It is that time! Plants that bloomed earlier now have ripe seed pods. My bed of MOSS ROSES along the front fence is still bright with blooms but the earlier ones are ripe and opening. Each summer for the last few years I have had a multicolored bed of 12 inch tall, very thick blooms. The pods open as soon as dry with dozens of tiny black seeds scattering. Anyone who wants a start can just scrape them off and scatter seeds on top of their new bed and wait for spring. If you want to keep to plant later they can be put in a container with a loose lid to finish drying. Too much moisture during the long winter is not good!

          CONEFLOWERS have bigger seeds that will soon be ripe for the pods to open. I generally let them do so as the birds need the food but they will not get all of them. A new group of perennials will be up next spring with a wide color range. They will not all be just what you planted.

          A seed is a complete plant in embryo, but dormant. There is a great difference in length of life. Some may take up to 3 years to germinate (Paeoni). Most germinate in the year after forming. The COSMOS in my front yard shed seeds earlier and the new plants are 6 inches high in August. The seeds with hard coats take longer unless you do some treatment. When you receive a packet check the requirements: (1) Quite often it says soak for 24 hours at room temperature. (2) Sometimes it may say to nick the seed to let moisture in. (3) It may say to use a fine file (fingernail will do) to score the outside coat. (4) Sometimes with berries you can put them in moist soil and stir in to get the coat rotted off and then plant as usual. 
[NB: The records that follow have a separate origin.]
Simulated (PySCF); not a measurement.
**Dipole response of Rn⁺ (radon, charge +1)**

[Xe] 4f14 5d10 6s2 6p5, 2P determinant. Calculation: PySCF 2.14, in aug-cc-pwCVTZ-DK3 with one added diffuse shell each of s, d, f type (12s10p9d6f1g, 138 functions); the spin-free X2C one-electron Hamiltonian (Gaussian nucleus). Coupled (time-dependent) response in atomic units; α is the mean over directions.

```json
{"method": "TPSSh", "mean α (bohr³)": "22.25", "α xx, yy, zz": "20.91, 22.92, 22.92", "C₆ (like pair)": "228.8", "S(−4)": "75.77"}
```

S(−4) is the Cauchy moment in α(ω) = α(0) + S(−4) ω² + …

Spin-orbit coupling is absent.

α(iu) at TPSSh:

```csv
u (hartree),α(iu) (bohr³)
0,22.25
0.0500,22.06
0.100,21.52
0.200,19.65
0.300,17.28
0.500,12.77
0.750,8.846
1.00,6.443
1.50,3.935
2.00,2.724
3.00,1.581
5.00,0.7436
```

          Some seeds will not grow unless it is frosted but you can put them in the freezer over winter. Our Nebraska soil generally freezes several times but down South it may not. Other seeds will not germinate unless they reach a certain warmth. Read the directions on the packet!! In early spring some will need extra heat to wake them up.

          You need to know if the seeds you plant are acid or alkaline soil lovers. And desert plants like sandy nearly dry soil. Bog or water lovers like lots of sphagnum moss to keep the soil damp.     

          Seeds are usually covered by soil about the same depth as the mother plant. Some can be tossed on top which I do with my annual poppies, cosmos, and other small seeds. If my soil seems to be hard on top I run a rake over once so the seed can get a good rooting area. If I start them in pots ahead of time I do not pour water on top which could bury some, especially very small seeds, but I put the pot in a big container with several inches of water and give it several hours for the water to work its way up. Thus you do not bury the seed.

          For larger seeds I make a row with a hoe. I then cover the seeds with soil the depth the seed is thick. This is an important time in the life of a plant so soil should not be too dry, too wet, too deep or too cold. The soil should be firm around the seed to enable its roots to get started. I walk on the ones I just throw on top.  If I made a row for them I pat them carefully with the hoe, making sure the soil is not wet as I do not want to trap them in the ground with a crust on top. Putting some potting soil on top will help if you are dealing with heavy clay soil.